Maria Susanna Cummins 1827-1866
American essayist, and novelist.
Cummins was one of the most successful writers of domestic fiction in the mid-nineteenth century. Her first novel, The Lamplighter (1854), was a publishing sensation that sold seventy thousand copies in its first year.
Cummins was born in Salem, Massachusetts on April 9, 1827 to the Honorable David Cummins and his third wife, Maria F. Kittredge. She was first of four children from that marriage and the fifth of her father's eight children. Mr. Cummins's professional success allowed him to provide his large family with a comfortable, financially secure existence in Dorchester, Massachusetts. He tutored Cummins in her early childhood, giving her a classical education and encouraging her to develop her talents as a writer. She read widely throughout her youth, and later studied in Lenox, Massachusetts, at Mrs. Charles Sedgwick's Young Ladies School. There she met Catharine Maria Sedgwick, sister-in-law of the proprietor and one of New England's well-known novelists. Influenced by the women she encountered at school, Cummins returned to Dorchester and began publishing anonymous stories in various periodicals. She was twenty-six when The Lamplighter was released. Despite the phenomenal success of the novel, Cummins continued to live a quiet life with her family. She published three more novels with varying degrees of success: Mabel Vaughan (1857), El Fureidis (1860), and Haunted Hearts (1864). Cummins remained in Dorchester the rest of her brief, unmarried life, teaching Sunday school at the local First Unitarian Church, and writing regularly. She did some traveling and published two long essays about her experiences abroad in The Atlantic Monthly. “A Talk about Guides” (June 1864) and “Around Mull” (July 1865) discuss Cummins's visits to England, Scotland, and the Alpine region. She returned from her second European trip with failing health and died of an unspecified abdominal ailment on October 1, 1866 at the age of 39.

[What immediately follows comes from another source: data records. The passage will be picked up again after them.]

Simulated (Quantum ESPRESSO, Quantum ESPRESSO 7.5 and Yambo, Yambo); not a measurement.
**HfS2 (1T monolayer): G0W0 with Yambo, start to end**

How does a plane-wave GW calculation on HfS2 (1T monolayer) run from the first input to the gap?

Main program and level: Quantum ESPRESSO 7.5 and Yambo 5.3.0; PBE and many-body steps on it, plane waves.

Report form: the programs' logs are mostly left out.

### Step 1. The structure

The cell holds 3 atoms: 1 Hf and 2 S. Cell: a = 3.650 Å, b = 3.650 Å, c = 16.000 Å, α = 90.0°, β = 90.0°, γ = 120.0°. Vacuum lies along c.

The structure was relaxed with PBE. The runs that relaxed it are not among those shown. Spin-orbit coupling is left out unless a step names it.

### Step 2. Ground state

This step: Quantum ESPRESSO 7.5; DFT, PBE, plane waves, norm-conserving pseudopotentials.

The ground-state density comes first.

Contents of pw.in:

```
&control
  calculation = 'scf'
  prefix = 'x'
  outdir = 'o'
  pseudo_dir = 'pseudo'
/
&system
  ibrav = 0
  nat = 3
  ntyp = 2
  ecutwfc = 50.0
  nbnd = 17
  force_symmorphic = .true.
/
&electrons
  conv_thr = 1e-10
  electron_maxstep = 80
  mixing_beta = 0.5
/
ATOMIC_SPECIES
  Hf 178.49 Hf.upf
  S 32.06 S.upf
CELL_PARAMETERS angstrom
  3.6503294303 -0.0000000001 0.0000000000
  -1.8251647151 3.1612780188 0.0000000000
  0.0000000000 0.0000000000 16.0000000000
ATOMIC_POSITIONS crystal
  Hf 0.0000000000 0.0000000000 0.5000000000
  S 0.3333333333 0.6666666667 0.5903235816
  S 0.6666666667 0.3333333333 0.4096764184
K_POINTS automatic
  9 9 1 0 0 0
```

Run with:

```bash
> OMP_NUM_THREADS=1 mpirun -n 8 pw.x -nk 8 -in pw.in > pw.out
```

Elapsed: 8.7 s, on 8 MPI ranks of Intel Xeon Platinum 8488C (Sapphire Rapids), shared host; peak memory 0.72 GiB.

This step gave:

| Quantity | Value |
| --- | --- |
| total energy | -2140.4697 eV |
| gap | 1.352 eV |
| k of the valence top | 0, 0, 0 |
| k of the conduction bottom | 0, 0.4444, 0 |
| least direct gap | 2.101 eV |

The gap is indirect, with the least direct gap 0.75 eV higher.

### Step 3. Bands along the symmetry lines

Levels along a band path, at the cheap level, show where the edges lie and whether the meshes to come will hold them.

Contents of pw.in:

The Lamplighter brought sudden fame to Cummins when she was 26 years old. The novel was first published anonymously, but the author’s name was quickly revealed. The Lamplighter was one of the most notable American best sellers of the 1850s. It sold 20,000 copies in 20 days and twice that amount in its first two months. Thirteen different British firms published the novel, and it was later translated into six foreign languages. In Boston, The Lamplighter was adapted—unsuccessfully—for the stage. The novel was distributed in a variety of formats: lavishly illustrated editions for art lovers, diminutive versions for railroad travelers, and picture books with an abridged story for children. It tells the story of a severely neglected young orphan, Gerty, who—through the kindnesses of strangers and her own moral fortitude—rises from material and emotional impoverishment to graceful, spiritually mature adulthood. Like The Lamplighter, Cummins's second novel, Mabel Vaughan, was well received by the public. Attacking the materialism of American society, the novel offers a female protagonist that is antithetical to Gerty’s character. In order to achieve fulfillment, wealthy Mabel must witness the loss of her family's extravagant way of life, and avoid their moral dissipations. She then helps her family reestablish itself in rural Illinois. Unlike the first two novels, Cummins's final two—El Fureidis, and Haunted Hearts—were not as popular with the public. Set in Syria, El Fureidis tells the romantic tale of Havilah, a beautiful Rousseau-like child of nature who is innocently uninhibited. Haunted Hearts is a historical murder mystery set during the War of 1812. It depicts the personal decline of Angeline Cousin, a coy, fan-whipping coquette who, because of one thoughtless act of passion, is socially ostracized, and thus ruined. Her redemption comes only after years of suffering.
The extraordinary commercial success of Cummins's The Lamplighter elicited hostility from certain members of the literary establishment, who pejoratively called it “sentimental fiction.” Nathaniel Hawthorne famously asked his publisher, “What is the mystery of these innumerable editions of The Lamplighter, and other books neither better nor worse?” Comments such as these had considerable influence on the early critical reception of domestic fiction and helped to create a stigma of unoriginality around the genre. Yet despite the lack of critical acclaim, Cummins's novels were republished and continued to be read for generations after her death. By the early twentieth century, however, Cummins's reputation and her works fell into near obscurity. Awareness began to rise again in 1948, when Cummins's first three novels were re-released by the distinguished Tauchnitz Library. Contemporary criticism has since emancipated Cummins's fiction from the restrictive labels that had prevented it from being treated with greater respect. Cummins's novels reflect transformative changes in nineteenth-century American society, and modern critics find in them important articulations of the stresses these shifts impressed on Americans. Recent criticism portrays the author as an astute literary realist who recorded the hardships of the economically and politically disenfranchised, particularly women, during America's social transition from an agrarian to industrial nation. Elizabeth Barnes suggests that The Lamplighter displays a means by which “passionate individuals achieve their self-possession” and that the novel reveals a “relational model of selfhood that undergirds nineteenth-century notions of independence.”